I was reading Eleanor Catton's (2013) Mann Booker winning novel, The Luminaries, late into the night and then into the early morning. The summary penultimate chapter in Part I recounts the twists and turns of the complex plot and its protagonists.
I had begun to have doubts about the dresses Anna Wetherell appears to have acquired as salvage from ships wrecked on the treacherous bar to Hokitika harbour, the 1865 gold rush town on New Zealand's South Island west coast in which the novel is set.
These five dresses contain a fortune (£4,000) of gold sown into the seams. It already seemed unlikely that a man or woman could carry around a load of gold in their clothes without knowing it. It is heavy and dense stuff after all. Then I got to wondering how much gold £4,000 would have bought in 1865.
I got out of bed and turned on the computer. It was 5 am.
I first found a list of historical gold prices at US$ prices per Troy ounce. I then looked for historical £/$ exchange rates but could not find them. But I came across a National Archives spending power converter. £4,000 in 1870 comes out at a value of £182,000 in 2005 (the setting on the NA converter). Using a 2005 gold price and a current £ to $ exchange rate that original £4,000 might have purchased (give or take) 689 Troy ounces or 47lbs 4oz of gold in 1865.
That is an awful lot of gold.
Dividing that by the five dresses gives a weight of gold per dress of over 9lbs (4kg).
Walter Moody, the character doing the summarising in the novel in his head, asks about Wetherell,
'Was total ignorance really possible? As an opium eater, perhaps she had not noticed the added weight as a sober woman might.' (p.344-5)
If my calculations are correct (and the plot doesn't revise the figures for the value of the gold stitched into the dresses in the second half of the book) I would say it is impossible that Anna Wetherell would not have realised that her dresses, and her 'orange whoring dress' (p.345) in particular, were a little on the heavy side.
And indeed her unusually observant clients might have noticed something as in,
'Is that 9lbs of gold dust and nuggets stitched into your dress or are you just pleased to see me?'
So to speak.
Just as a check I did the following.
Even simply dividing the £4,000 by the 1865 price of gold at $18.94 a Troy ounce (without bothering about the conversion into US$ or historical purchasing power converters) this gives 211 Troy ounces which roughly equates to 12lbs of gold or 2.4lb (about a bag of sugar) per dress.

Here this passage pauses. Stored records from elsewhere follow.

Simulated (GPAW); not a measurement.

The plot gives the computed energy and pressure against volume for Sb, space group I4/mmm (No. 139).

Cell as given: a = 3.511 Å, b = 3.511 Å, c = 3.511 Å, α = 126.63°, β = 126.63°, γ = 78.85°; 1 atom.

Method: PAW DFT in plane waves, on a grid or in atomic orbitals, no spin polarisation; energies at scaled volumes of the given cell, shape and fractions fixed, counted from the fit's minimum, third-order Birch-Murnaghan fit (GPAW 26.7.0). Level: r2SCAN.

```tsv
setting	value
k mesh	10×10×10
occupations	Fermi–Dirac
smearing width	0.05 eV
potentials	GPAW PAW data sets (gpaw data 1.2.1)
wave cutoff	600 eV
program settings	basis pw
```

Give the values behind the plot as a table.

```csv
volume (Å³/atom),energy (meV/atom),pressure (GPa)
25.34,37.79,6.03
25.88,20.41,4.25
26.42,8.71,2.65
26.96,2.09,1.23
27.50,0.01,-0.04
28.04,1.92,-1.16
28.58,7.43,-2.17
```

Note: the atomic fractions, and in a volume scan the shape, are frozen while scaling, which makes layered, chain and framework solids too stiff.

Maybe dresses with all those stays and whale bone were really that much heavier. But I don't think so.
Although on this page on Early Victorian Fashion (up until 1906 for below) we find this,
Six petticoats at least were needed to hold the wide skirts out. The cotton, flannel or wool petticoats used under one skirt could weigh as much as 14 pounds, so clothes were uncomfortably hot and heavy in summer.
So far as I recall we do not know how many petticoats Anne Wetherell was wearing in The Luminaries.
For interest here is a blog entry on Eleanor Catton's March 2014 visit to the Arahura Marae outside Hokitika. She is @EleanorCatton on Twitter.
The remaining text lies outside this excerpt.